In Conversation With …Stuart Gardiner

My first ‘conversation’ is with Stuart Gardiner who, working with his wife Sam in Stuart Gardiner Designs, is responsible for some amazing Infographic Tea Towel Designs.  Once you have seen one, you will always recognise his others, good brand awareness; they are visually compelling.  I am a big fan of Stuart’s designs because they are always so handy in preparation for a Pub Quiz; they provide you with the knowledge you always wanted to know, but never had.
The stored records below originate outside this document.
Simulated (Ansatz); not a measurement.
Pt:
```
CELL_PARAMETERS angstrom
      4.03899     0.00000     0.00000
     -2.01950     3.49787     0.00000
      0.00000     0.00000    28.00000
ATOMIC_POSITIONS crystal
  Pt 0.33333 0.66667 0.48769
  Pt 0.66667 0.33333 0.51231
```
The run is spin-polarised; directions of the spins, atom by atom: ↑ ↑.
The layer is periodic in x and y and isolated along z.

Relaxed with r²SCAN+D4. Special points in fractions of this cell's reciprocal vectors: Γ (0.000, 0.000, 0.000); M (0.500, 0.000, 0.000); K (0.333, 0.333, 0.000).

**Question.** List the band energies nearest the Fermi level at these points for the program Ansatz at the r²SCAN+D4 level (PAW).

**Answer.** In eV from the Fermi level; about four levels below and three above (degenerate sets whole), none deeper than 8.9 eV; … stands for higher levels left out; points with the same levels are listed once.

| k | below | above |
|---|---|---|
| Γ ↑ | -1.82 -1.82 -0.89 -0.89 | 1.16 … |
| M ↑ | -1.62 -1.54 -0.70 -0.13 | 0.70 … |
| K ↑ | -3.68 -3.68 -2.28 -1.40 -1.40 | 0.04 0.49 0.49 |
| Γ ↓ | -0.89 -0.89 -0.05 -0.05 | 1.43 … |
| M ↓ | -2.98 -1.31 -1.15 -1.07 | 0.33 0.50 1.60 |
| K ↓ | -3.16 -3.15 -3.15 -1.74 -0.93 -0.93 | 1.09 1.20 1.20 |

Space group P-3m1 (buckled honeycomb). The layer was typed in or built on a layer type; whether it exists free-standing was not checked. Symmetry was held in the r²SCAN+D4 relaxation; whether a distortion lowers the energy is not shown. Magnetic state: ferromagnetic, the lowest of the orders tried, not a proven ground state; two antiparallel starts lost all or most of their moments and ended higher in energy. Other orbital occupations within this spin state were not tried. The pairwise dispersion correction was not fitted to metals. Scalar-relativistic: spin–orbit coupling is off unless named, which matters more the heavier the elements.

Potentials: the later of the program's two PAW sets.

If you didn’t know (but I am sure any Museum Visitor will know), an Infographic is a representation of information in a graphic format, designed to make data easily available at a glance.  Infographics predate writing, as a means of disseminating information – cave drawings are the earliest known example.

Young children often have a clear idea about what they want to be when they grow up: train drivers and astronauts are popular choices.  Did Stuart Gardiner always want to be a Tea Towel Designer?

“At Primary School, my dream job was to be a Super Hero but after that I had no idea.  I’ve always been drawn to Typography and graphic images and illustration.  My degree course was at Falmouth University in Graphic Information Design.  The course allowed me to explore my own ideas in this field.

My first job after university was designing packaging for joysticks for a Gaming Company.  It wasn’t very exciting.  After that I went into the music industry, designing album covers etc which I realised, after a few years, was a dying business.  Going alone seemed like the only option for me after that and I had a lot of ideas…..

Tea Towel designing began in 2009, and thanks to some encouragement from the then buyer at Liberty, the rest as they say……..

I have been commissioned by Liberty of London, Lurpak – A Homage to Baking and Selfridges Ocean Project.  Now, most of my work is for my own company.  I think I have designed about 21 tea towels (18 in my own range) and am currently designing three more to launch this year”

I asked about the ‘Tongue Twister’ tea towel which didn’t seem in keeping with some of the Infographic designs: “The Tongue Twister design was one of my first.  I didn’t have a set idea, at that stage, of which direction my range would go.  It (the Tongue Twister) was the ultimate design to indulge my love of typography.  At that point, I didn’t know that food and drink would become such a never-ending subject matter to me.  Tongue Twister is different from my others but at the time it didn’t stand out too much.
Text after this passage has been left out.